The release of Microsoft Vista SP1 hasn't impacted IT administrators' plans to adopt the newest Windows OS, a June 2008 online survey conducted by King Research and commissioned by KACE Networks found. In fact, more IT departments have no Vista-migration plans than a similar November 2007 survey found.

The King Research June 2008 survey found that of the 1,162 IT professionals surveyed, 60 percent had no Vista migration plans, an increase of 7 percent from a November 2007 King Research survey of over 900 IT professionals. Ninety-two percent of the participants said the Vista SP1 release hadn't changed their migration plans.

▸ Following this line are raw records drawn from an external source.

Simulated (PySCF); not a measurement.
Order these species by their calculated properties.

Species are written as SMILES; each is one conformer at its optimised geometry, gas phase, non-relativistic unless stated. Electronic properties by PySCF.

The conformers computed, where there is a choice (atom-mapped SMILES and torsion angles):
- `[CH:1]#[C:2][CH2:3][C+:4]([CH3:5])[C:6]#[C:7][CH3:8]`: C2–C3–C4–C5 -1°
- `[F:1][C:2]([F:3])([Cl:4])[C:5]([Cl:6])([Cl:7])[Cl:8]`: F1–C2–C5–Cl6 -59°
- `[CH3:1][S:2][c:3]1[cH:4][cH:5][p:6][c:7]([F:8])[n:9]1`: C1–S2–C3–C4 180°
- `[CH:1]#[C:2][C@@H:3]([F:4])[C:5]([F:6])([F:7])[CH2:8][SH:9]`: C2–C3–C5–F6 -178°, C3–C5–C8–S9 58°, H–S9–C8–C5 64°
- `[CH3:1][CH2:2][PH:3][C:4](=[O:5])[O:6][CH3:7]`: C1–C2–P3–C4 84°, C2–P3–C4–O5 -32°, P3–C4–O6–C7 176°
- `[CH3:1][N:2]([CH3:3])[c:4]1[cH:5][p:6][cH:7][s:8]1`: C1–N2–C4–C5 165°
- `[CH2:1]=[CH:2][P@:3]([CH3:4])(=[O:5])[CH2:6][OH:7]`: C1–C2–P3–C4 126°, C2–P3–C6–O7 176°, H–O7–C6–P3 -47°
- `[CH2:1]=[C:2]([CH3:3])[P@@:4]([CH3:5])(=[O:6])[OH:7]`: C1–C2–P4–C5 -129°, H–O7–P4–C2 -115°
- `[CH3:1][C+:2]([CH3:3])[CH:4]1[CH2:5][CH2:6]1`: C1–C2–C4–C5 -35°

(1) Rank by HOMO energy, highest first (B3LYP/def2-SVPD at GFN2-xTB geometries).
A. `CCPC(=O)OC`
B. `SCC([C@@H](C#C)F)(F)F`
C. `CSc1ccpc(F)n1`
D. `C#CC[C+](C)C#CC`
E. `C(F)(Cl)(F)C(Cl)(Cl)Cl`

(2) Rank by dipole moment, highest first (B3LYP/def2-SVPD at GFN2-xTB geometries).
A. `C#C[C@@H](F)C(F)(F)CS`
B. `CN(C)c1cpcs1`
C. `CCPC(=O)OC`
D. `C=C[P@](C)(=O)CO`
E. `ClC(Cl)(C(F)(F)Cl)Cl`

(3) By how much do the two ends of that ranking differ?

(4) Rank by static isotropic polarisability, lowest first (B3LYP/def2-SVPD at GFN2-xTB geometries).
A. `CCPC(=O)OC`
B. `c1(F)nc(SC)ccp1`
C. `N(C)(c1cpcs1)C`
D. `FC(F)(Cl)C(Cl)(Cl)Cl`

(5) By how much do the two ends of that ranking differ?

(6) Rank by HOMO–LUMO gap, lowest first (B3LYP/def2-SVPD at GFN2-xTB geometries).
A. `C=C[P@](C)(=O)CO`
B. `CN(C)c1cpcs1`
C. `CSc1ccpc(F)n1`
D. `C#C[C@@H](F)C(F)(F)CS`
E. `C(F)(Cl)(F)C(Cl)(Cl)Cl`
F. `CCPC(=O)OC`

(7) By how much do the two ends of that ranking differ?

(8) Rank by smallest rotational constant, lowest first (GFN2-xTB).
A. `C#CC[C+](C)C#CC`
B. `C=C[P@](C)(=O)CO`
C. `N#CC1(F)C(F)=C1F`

The good news for Microsoft is that overall, fewer IT professionals had Vista concerns after the SP1 release (82 percent) than in the November 2007 survey (90 percent), even though the increased confidence hasn't led to increased adoption. Three percent of the survey participants said the SP1 release actually delayed their Vista-migration plans (two percent said the SP1 release accelerated their migration plans).

The June 2008 survey found that the overwhelming (83 percent) Vista-migration concern was its compatibility with required business software. The OS's performance (i.e. boot time, speed) was also a significant concern (over 60 percent), as were user's adaptation to the new interface (nearly 60 percent) and Vista's stability (over 50 percent).

While Vista concerns aren't breaking news, the survey's findings about continued interest in non-Windows OS adoption as an alternative to a Vista-migration might raise some Microsoft-executive eyebrows. The June 2008 survey found that 42 percent of the IT professionals surveyed said they've considered adopting non-Windows OSs as an alternative to a Vista migration, down from 44 percent in the November 2007 survey. While the number of IT professionals considering non-Windows OSs as a Vista-migration alternative dropped 2 percent from November 2007 to June 2008, the number of non-Windows OSs deployments increased.

In stark contrast to decreasing Vista-migrations, non-Windows OS deployments increased from 9 percent in November 2007 to 11 percent in June 2008. The number of expected non-Windows OS deployments also increased from 25 percent in November 2007 to 30 percent in June 2008. Even the number of participants that said there was no possibility of switching to a non-Windows OS decreased from 15 percent in November 2007 to 8 percent in June 2008. Mac OS remained the alternative OS most likely to be deployed in place of Vista (29 percent), followed by Red Hat Linux (roughly 24 percent) and Ubuntu (approximately 22 percent).

A PDF of the June 2008 survey results is available at KACE Networks' "Windows Vista Adoption Trends: A Survey of Technology Professionals" web page. A PDF of the November 2007 survey is available at KACE Networks' "Windows Vista Adoption and Alternatives: A Survey of Technology Professionals" web page. I had to register once to access both documents.